FOLLOWING his election as Opposition Leader, John Howard was soon involved in a head to head parliamentary debate with Prime Minister Keating in which both participants made claims about their own, and their opponent's, record in Government.
One of Mr Keating's proudest boasts in that debate has been to claim that "the Australian economy today is 40 per cent more competitive than when he (John Howard) was in office". Allowing the Prime Minister some parliamentary debate licence in rounding up, this claim is broadly correct: the Treasury's index of international competitiveness based on changes in relative unit labour costs shows an increase of 37 per cent between March 1983 and September 1994 (an average increase of about 3.2 percentage points a year).
Note that, on Mr Keating's basis, Australia's international competitivness also increased during the period of the Fraser Government, in which John Howard was a senior minister (though not Treasurer until 1978). Australia's "competitiveness" then increased by about 11.3 per cent (about 1.6 percentage points a year) between December 1975 and March 1983.
The more important observation about the Prime Minister's claim relates to the way in which the increase in competitiveness has been achieved.
Changes in international competitiveness mainly occur in one of two ways. First, Australia's costs (or prices) can increase at a faster or slower rate than those of our trading partners; secondly, our exchange rate can depreciate or appreciate relative to the (average) rates of our trading partners.
Taken in isolation, $A depreciation tends to increase our international competitivess by making it easier for Australian producers to compete against higher priced imports and by making it more profitable to export because of higher prices (in $A).
However, an exchange rate depreciation-induced improvement in competitivess also indicates that Australians have experienced a relative decline in living standards because we have to sell an increased quantity of exports in order to purchase the same quantity of imports.

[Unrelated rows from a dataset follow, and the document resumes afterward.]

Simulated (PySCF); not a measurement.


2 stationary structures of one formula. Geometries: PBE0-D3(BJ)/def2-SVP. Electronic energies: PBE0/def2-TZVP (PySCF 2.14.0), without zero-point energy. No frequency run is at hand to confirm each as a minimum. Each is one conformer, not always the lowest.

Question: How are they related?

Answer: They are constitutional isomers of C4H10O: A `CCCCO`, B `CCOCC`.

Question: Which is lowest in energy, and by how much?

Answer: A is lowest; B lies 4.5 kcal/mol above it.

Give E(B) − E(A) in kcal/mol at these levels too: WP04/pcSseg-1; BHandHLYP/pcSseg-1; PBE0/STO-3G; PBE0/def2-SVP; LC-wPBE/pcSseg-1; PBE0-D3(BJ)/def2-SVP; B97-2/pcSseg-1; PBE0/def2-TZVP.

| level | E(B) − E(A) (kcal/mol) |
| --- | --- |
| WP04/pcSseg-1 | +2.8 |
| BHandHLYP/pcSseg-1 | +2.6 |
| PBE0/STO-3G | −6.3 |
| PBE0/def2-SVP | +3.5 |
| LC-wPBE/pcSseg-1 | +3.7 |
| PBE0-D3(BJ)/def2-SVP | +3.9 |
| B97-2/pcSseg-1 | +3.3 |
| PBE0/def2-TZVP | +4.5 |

In point of fact, this is exactly what has happened under the Hawke-Keating Labor governments. Mr Keating's 37 per cent improvement in competitiveness is more than accounted for by the depreciation of 45 per cent in the $A. He can hardly claim credit for an improvement in "competitivess" that simply reflects the response of financial markets to changes in Australia's external trading position and changes in our relative prices and costs. Indeed, about 15 per cent of the 45 per cent depreciation was needed just to offset the faster growth in Australia's unit labour costs than in our major trading partners -- more a cause for hanging one's head in shame rather than boasting about it.
Thus, on closer analysis, Mr Keating's boast turns out to be a hollow one. Labor's policies of wages restraint under the Accord actually resulted in a continuing rise in our labour costs and a deterioration in our real capacity to compete internationally. That deterioration was recouped by a depreciation in the exchange rate, which also had to depreciate quite a lot further in order to keep our international accounts even in the poor shape they are now in.
Note that, during the Fraser Government's period in office, Australia's unit labour costs also increased about 19 per cent faster than those of our major trading partners. However, this deterioration occurred in that Government's last two years, when the union movement deliberately engineered the wages "break-out" that Mr Keating himself later publicly condemned as a major cause of the large jump in unemployment in 1982-83.
The reality is that measures of changes in "competitiveness" such as that apparently used by Mr Keating in trying to score off Mr Howard are not necessarily a good indicator of a Government's policy performance. Such misuse of data does not engender confidence in the Government's ability to make sound policy decisions.